Sitting in the majestic Carnegie Hall, Orpheus Chamber Orchestra almost looked dwarfed by the sheer size of the stage. Cristi Andrews Cohen’s voice echoed as she recited the poem by Richard Dehmel. But then soft hums emanated from the strings, incessant but quiet at first, slowing building to a larger, richer sound that enveloped the hall.

And so began Arnold Schoenberg’s Verklärte Nacht (“Transfigured Night”). A tense piece, reflective of the anxiety of the protaganist in Dehmel’s poem, who is confessing to her lover that she is pregnant with another man’s child, Verklärte Nacht is also deeply romantic. Orpheus achieved this subtle balance perfectly. Towards the end of the piece, as the music swayed more frequently between major and minor, ripe with chromaticism, an unresolved chord rang out as the violins plaed quiet pizzicatos underneath. Draped atop this agitated musical idea, the first violin played a long legato line, an extremely romantic gesture that perfectly reflected the man’s acceptance of his lover and her unborn child.

A true precursor to Schoenberg’s exploration of free tonality and his eventual abandonment of traditional tonal harmony, Verklärte Nacht is ripe with intricacies and musical contradictions: it is tonal and atonal, anxious and carefree, gritty and delicate. Despite all of its complications, Orpheus never let up, relishing in the constant key changes, quick descending scales and dotted rhythms that finally end in a shimmering and auspicious tone.

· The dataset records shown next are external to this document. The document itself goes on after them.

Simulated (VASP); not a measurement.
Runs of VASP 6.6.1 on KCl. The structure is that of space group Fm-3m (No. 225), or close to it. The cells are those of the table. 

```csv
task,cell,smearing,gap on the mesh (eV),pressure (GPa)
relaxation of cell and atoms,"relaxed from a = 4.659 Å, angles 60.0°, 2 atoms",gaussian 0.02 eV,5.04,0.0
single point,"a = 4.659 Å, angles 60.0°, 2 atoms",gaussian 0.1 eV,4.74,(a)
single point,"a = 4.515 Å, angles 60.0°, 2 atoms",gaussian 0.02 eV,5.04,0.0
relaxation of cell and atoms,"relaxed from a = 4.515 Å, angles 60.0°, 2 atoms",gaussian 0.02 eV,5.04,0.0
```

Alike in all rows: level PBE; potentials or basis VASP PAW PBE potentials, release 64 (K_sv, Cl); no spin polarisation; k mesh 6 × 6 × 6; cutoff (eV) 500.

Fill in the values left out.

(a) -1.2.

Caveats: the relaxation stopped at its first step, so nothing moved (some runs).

After we had all been subdued by Schoenberg’s lush tonalities, Gabriel Kahane, the Music Alive Composer-in-Residence with Orpheus Chamber Orchestra for the last two years, jogged on stage to the center podium. His brown, curly hair bouncing, he stood before the audience in jeans, Converse and a smart blue jacket. Kahane introduced himself, the piece and the orchestra behind him, and then dove right into the performance of his centerpiece song cycle, Gabriel’s Guide to the 48 States.

In the 1930s, the American government launched the Works Progress Administration (WPA), putting thousands of Americans to work on a variety of public service projects that were meant to rebuild the country’s infrastructure as well as American morale. Working on anything from the construction of bridges and ski lodges to the restoration of one-room schoolhouses, the WPA also employed writers. What became the Federal Writers Project (FWP), these out-of-work writers crafted the American Guide Series, a set of travel guides for the United States.

Much of the libretto in Gabriel’s Guide to the 48 States is taken from these FWP guides, but it also consists of “life histories”, recorded interviews with local Americans, as well as selections from Harry Hopkins’ Spending to Save, a first-hand account of the inner workings of the WPA. The result is a rich tapestry of memories, snapshots and local oddities that colour the 1930s with a certain flair, a joie de vivre uncommon to an otherwise dark and depressive era.

Kahane’s music is the perfect blend of atonality and simple, folksy tunes. Himself switching between banjo and electric guitar, Kahane had a variety of parts written for Orpheus. At one point, you could hear horns, woodwinds, strings plus a triangle, xylophone, cow bell, woodblock and snare drum. This playful character was complemented in the woodwind parts. At various points on our journey, flutes, oboes and clarinets flourished, often as a quick burst of sound, but other times as part of a larger build up in both the libretto and the overall musical tone. With so much activity on stage, it sometimes sounded like there were 100 plus musicians on stage, as opposed to the 30-odd musicians that make up Orpheus Chamber Orchestra.

Gabriel’s Guide to the 48 States is clever and fun. Kahane explored big cities, cities like Los Angeles, Chicago and New York where the glamour of the Roaring 20s still lingered, but he also traveled to smaller towns and recounted some interesting tales. Like in the song “Folklore (Bridgeport, Connecticut)”, where a tale about a General Washington is told in which he fools his infantry into believing his horse will eat oysters, just so he can get a seat at a crowded table in the pub. It’s in songs like this that we see a bit of the lunacy, the quirky side of the 1930s that many Americans clung to in these demoralizing times.

Kahane tells us his song cycle is a tribute to democracy, and thus, Orpheus Chamber Orchestra. As a group founded on democratic ideals – they do not have a conductor, but rather a “core” team of leaders selected from the orchestra to lead a particular piece – Orpheus was the perfect ensemble to perform a piece written as a brazen retelling of American history. Combined with Arnold Schoenberg’s Verklärte Nacht, the concert at Carnegie Hall was a tribute not only to democracy, but also to American song.